Flying car gets Japan's ambitions off the ground
A small flight for one car, but a giant leap for local industry
It was caged and only hovered for about a minute, but it flew.
The new flying car made by NEC is essentially a large drone with four propellers, but it is capable of carrying people.
The Japanese electronics maker demonstrated the machine, which flew without a passenger, in a Tokyo suburb on Monday.
Powered by a battery, it rose briefly to about 3 metres above the ground before settling down again.
But behind the somewhat underwhelming, drama-free demonstration lies a bigger ambition.
Japan’s government wants the country to become a leader in flying cars after missing out on advancements in technology such as electric cars and ride-hailing services.
The country’s technological strategy calls for shipping goods by flying cars by about 2023 and having people ride flying cars in cities by the 2030s.
“Japan is a densely populated country and that means flying cars could greatly alleviate the burden on road traffic,” said Kouji Okada, a leader of the project at NEC.
“We are positioning ourselves as an enabler for air mobility, providing location data and building communications infrastructure for flying cars.”
For the past few years, Japan has developed a small, passionate flying-car community that believes the country has the engineering expertise and right environment to foster a global industry in the vehicles.
Venture capitalists set up a Drone Fund devoted to investing in autonomous aircraft in general and flying cars in particular.
Although Monday’s demonstration was among the first by a major Japanese corporation, NEC is not planning to mass-produce the flying car, Mr Okada said.
Project partner Cartivator will start mass producing the machines in 2026, said the start-up’s co-founder, Tomohiro Fukuzawa.
NEC engineers and Cartivator, which it sponsors, spent about a year developing the model.
It is about 3.9 metres long, 3.7 metres wide and 1.3 metres tall, and weighs about 150 kilograms.

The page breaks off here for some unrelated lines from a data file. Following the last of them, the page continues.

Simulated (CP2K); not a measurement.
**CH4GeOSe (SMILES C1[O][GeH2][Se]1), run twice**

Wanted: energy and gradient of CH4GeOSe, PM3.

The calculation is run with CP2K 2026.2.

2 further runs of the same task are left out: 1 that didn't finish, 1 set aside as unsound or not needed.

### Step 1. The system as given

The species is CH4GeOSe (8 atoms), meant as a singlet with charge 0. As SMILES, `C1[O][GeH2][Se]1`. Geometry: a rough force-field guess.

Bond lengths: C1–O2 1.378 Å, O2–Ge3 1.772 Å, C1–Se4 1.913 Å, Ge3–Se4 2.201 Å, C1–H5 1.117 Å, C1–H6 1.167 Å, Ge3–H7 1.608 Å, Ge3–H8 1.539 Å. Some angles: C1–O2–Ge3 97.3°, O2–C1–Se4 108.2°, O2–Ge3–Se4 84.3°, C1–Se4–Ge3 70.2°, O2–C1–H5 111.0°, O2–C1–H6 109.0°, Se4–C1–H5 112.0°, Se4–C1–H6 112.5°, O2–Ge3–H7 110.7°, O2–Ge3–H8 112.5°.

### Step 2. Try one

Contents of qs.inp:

It’s being tested in a large, 10 metre by 20 metre cage to make sure it doesn’t fly out of control and injure someone or cause damage.
Japan is not the only country looking at flying cars. Dubai, Singapore and New Zealand have expressed similar intentions.
Google co-founder Larry Page’s Kitty Hawk is also working on a flying car, as is Uber Technologies.
Eventually, NEC’s flying car will be set free. Cartivator has been granted a permit for outdoor flights by Japanese government.